I think said system would be Sanitation, Transportation, and Public Works. Or whatever they want to name it, but those would be the ways to affect it. Courthouse district that can only be placed once per region but gives +1 district cap per adjacent district. Royal Court which can only be placed once per city but gives +2 district cap per region in the city. Aqueduct district which can only be placed once per region and gives +1 district cap for every adjacent River, Mountain, or Lake. Office of Scribes infrastructure which gives +3 district cap if the city is administered. Highway Network, giving +1 district cap per adjacent district. And so on. Big increases that are locked behind tech *and* local development, and in ways that are more/less efficient depending upon the city.
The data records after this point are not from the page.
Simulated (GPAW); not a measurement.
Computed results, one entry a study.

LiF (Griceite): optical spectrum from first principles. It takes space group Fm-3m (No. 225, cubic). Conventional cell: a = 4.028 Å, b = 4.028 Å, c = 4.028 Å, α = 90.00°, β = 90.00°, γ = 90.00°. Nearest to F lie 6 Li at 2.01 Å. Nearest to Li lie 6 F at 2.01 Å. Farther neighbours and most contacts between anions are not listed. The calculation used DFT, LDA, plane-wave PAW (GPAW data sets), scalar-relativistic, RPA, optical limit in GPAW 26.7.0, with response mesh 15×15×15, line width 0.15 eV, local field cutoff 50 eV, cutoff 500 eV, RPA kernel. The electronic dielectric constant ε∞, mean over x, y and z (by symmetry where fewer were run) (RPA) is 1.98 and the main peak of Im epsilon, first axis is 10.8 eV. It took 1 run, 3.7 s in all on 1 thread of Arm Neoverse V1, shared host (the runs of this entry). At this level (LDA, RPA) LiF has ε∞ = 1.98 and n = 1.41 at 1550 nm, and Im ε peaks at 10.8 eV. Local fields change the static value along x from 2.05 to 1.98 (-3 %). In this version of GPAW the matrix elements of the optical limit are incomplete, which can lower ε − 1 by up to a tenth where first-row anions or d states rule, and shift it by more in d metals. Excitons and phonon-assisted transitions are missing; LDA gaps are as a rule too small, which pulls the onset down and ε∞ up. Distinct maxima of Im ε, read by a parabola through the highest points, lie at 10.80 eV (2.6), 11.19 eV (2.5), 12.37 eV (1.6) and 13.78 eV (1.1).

Which tiles do I sacrifice for these districts? When do I build them, since I can extend off of them but I don't need more cap until I reach the cap? Which cities do I bother building more districts in at all? Do I move on to the next era to unlock this *very* important district so that I can utilize the land in my cities a lot more? If some of these are once per city, do I combine these regions to use the particularly rich land on the border or do I have 2 separate cities that I now have to build these twice in?
 
Aside from a hard limit on quarters, as the quarters are a bit unbalanced:
  • Quarter cost could scale a bit more with each quarter per region in my opinion - also per quarter type
  • Get rid of quarters getting two-way adjacency bonuses from same quarters (except maybe for farms, but for sure on production quarters)
 
A couple things that i think might help.
1.give population more role in production (change the base output of a specialist to 10)
2. make population more expensive to maintain (10 food per pop)
3. significantly increase cost of quarters...
4, possibly make quarters upgrade to get certain benefits, perhaps an era cost?(so Classical quarters wouldn’t benefit from Medieval infrastructure/techs)
5. give stronger benefits for high stability (say 60-90% has some benefits)
 
It could also just be the difficult level. Maybe higher ones will prevent us from quarter spamming by the natural stability mechanism?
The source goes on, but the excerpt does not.